Keywords

1 Introduction

Named entity recognition(NER) is a subtask of information extraction, which refers to a task of detecting spans from text and classifying their types. Among mainstream research methods, the NER task is commonly considered as a sequence labeling problem [1, 3, 6, 12, 24]: for each token of the input sequence, predict a class label assigned to it. The sequence labeling framework solves NER with an end-to-end way, and has achieved effective results on various datasets.

Fig. 1.
figure 1

Human annotation process of named entity extraction and recognition. The annotation rules and example set are chosen from CoNLL 2003 dataset.

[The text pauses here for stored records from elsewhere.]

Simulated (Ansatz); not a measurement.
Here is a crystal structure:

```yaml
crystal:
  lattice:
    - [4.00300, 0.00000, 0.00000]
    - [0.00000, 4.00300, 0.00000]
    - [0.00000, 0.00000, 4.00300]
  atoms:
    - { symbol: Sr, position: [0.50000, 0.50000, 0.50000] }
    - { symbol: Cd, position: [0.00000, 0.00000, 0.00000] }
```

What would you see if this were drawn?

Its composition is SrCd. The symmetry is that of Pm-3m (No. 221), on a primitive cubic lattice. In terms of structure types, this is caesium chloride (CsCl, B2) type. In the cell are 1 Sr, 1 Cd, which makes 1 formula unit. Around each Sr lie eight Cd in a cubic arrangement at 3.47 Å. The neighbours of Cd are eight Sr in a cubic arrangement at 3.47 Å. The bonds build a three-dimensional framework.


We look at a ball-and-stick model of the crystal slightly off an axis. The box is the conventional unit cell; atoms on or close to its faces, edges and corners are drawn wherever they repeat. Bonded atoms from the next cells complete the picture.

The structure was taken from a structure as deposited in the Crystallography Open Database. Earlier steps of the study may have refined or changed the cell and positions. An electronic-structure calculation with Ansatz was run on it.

However, this formalization of NER is quite different from the recognition process of humans. Figure 1 shows human conventions when annotating entity labels. The annotation rules should first be summarized according to human experience and background knowledge. Then the annotator would try to annotate a few examples according to the rules and adjust the rules based on example set. Finally, the annotation rule and the example set are combined together as prior knowledge to carry out the complete data annotation process.

Inspired by human convention, we propose a new framework that is capable of integrating knowledge from annotation rules and example set. Instead of treating NER as a sequence labeling problem, we formulate it as a deep semantic matching task [5, 14, 22]. Following the principle of two-phase framework [10], we design three sub-modules: 1) Prior Knowledge Encoding: encode the representation of entity types from annotation rules and example set, 2) Boundary Detection: predict the start and end index of candidate entities and extract the representation of them, 3) Semantic Matching: calculate the similarity between candidate span and different types. The input sentence is first sent to the boundary detection module to extract a set of candidates.

At the same time, we combine the annotation rules and example set corresponding to each entity type, and encode them to obtain the representation vector of the entity type. In the second phase, we input the representation vector of each candidate span and entity types into the semantic matching module. The label of candidate span is determined by the similarity of semantic representation between them. In order to measure the similarities between spans and entity types with different lengths, we introduce Word Mover’s Distance(WMD) [7], which is a novel distance function based on Earth Mover’s Distance(EMD) [20].

We conduct experiments on public NER datasets to show the effectiveness of our approach. Experimental results show that our deep semantic matching based framework outperforms both sequence labeling and machine reading comprehension based frameworks. In addition, we also conducted ablation experiments to verify the influence of different prior knowledge on our method. Our main contributions are summarized as follows:

  • We propose a novel deep semantic matching based NER framework which exploits prior knowledge and is closer to human annotation behavior.

  • Our boundary detection module overcomes the problem of excessive sample size and imbalance between positive and negative samples in previous entity classification methods.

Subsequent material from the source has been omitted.